For context, if A is a G-module where G is cyclic and $\sigma$ is the generator of G, then we define the endomorphisms $D=1+\sigma+\sigma^2+...$ and $N=1-\sigma of A$, and then $H^0=kerN/imD$ and $H^1=kerD/imN$.

Edit: The thread http://mathoverflow.net/questions/8599/tips-on-cohomology-for-number-theory posted be Leonid Postiselski is very pertinent and useful!

Answer 1

Here is a completely elementary example which shows that group cohomology is not empty verbiage, but can solve a problem ("parametrization of rational circle") whose statement has nothing to do with cohomology.

Suppose you somehow know that for a finite Galois extension $k\subset K$ with group $G$ the first cohomology group $H^1(G,K^*)$ is zero : this is the homological version of Hilbert's Theorem 90 ( you can look it up in Weibel's book on homological algebra, pages 175-176).

If moreover $G $ is cyclic with generator $s$, this implies that an element of $K$ has norm one if and only if it can be written $\frac{a}{s(a)}$ for some $a\in K$.
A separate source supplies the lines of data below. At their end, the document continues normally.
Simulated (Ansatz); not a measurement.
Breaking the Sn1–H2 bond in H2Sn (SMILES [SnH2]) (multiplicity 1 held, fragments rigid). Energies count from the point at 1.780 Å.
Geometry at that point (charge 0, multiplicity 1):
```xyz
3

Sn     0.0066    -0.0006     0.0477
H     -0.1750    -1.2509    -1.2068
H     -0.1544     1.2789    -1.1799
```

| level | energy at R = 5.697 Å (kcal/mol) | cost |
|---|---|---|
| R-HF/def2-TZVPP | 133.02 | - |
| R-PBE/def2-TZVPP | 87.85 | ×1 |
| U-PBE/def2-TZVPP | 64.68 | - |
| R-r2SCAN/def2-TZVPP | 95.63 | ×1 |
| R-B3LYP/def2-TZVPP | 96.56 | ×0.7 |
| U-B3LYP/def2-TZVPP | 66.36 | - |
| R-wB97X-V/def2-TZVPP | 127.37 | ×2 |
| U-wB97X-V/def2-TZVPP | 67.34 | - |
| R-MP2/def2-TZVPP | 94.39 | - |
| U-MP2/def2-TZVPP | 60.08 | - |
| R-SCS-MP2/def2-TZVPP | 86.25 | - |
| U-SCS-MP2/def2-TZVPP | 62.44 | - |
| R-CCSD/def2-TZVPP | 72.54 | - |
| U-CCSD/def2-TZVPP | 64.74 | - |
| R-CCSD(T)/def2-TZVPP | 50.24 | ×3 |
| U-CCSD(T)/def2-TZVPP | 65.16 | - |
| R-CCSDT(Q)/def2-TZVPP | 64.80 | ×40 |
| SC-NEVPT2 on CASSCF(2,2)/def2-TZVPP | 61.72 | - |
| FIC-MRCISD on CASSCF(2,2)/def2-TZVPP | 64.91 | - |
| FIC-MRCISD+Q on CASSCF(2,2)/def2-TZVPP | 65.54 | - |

Consider now the quadratic extension $k=\mathbb Q \subset K=\mathbb Q(i)$ with generator $s$ of $Gal(\mathbb Q (i)/\mathbb Q)$ the complex conjugation.The statement above says that $x+iy\in \mathbb Q(i)$ satisfies $x^2+y^2=1$ iff $x+iy=\frac{u+iv}{s(u+iv)}=\frac{u+iv}{u-iv}=\frac{u^2-v^2}{u^2+v^2}+i\frac{2uv}{u^2+v^2}$ for some $u+iv\in \mathbb Q (i)$ .

So we have obtained from group cohomology the well-known parametrization for the rational points of the unit circle $x^2+y^2=1$ $$x=\frac{u^2-v^2}{u^2+v^2}, \quad y=\frac{2uv}{u^2+v^2}$$.

Answer 2

I'm not sure if this is what you're looking for, but I always think of group (co)homology in terms of the homology of the classifying space for your group. Assuming $G$ is discrete, then there is a topological space $BG$ with the property that $\pi_1 BG=G$ and the higher homotopy groups vanish. By construction, $BG$ has a contractible cover $EG$ so that $EG/G=BG$.

$H_n(BG)$ is the same as the algebraically defined $H_n(G)$ since, if we take the cellular chain complex of $EG$ we end up with a resolution of the integers by $G$-modules because of the action of $G$ on $EG$ passes to the chain groups. Then tensoring by the integral group ring of $G$ just divides out the $G$ action and we get the cellular chain complex of $BG$.

Answer 3

I feel like my answer to every question of this kind is "the treatment in Silverman's book on elliptic curves is really nice," but the treatment in Silverman's book on elliptic curves is really nice!

In particular, for H^1 at least I always find it quite nice to think in terms of twists. Quite generally: if X is a variety over a field K, and L/K is a Galois extension, we say that X'/K is a L-twist of X if there exists an isomorphism between X and X' over L. (If we just mean X' is an L-twist for some L, we just call it a twist of X.)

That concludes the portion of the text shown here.